Dropkick Murphys: The importance of being earnest

Ken Casey is calling from Denver, Colorado. The Dropkick Murphys frontman seems in a chipper mood, but then it’s the very day that the Boston Irish punk troupe releases their new album, “Going Out In Style.” Seems Casey has something else to be cheerful about, though.
“It’s going to be 70 degrees here today,” he says with great relish.

“It’s great to have only a shirt on. I might even go and buy a pair of shorts,” he boasts.

After an incredibly bitter winter in his hometown, his joy is palpable.

As for the record, the band brings in old pals like Bruce Springsteen and comedian Lenny Clarke as guest vocalists, but South Boston writer Michael Patrick MacDonald — author of “All Souls” and “Easter Rising” — takes a larger role, fleshing out a basic theme into a fully realized story.

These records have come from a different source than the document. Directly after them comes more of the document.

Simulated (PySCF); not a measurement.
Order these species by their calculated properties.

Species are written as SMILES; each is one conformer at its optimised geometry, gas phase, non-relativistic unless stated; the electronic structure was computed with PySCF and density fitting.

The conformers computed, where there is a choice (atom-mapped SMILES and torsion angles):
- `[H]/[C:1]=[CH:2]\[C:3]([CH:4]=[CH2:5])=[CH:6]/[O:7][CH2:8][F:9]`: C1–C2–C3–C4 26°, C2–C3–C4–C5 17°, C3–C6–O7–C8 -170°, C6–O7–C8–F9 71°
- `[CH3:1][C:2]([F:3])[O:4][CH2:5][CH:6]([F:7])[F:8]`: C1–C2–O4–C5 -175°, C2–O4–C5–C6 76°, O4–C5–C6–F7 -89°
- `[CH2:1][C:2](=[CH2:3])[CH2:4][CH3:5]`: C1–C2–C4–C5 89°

“It’s a traditional with Irish music that used to happen fairly regularly,” Casey says of literary and musical hook-ups. “If you look at James Joyce’s ‘Finnegan’s Wake’ coming from a song. ‘The Old Triangle’ inspired by a Brendan Behan play, it’s kind of a lost art. Especially because of the way people get their music now by iTunes and all that. We still try to make albums. It’s an exiting idea to us. But it seems in order to get people to take notice of an album, you almost have to do something like this rather than it be just a bunch of songs.”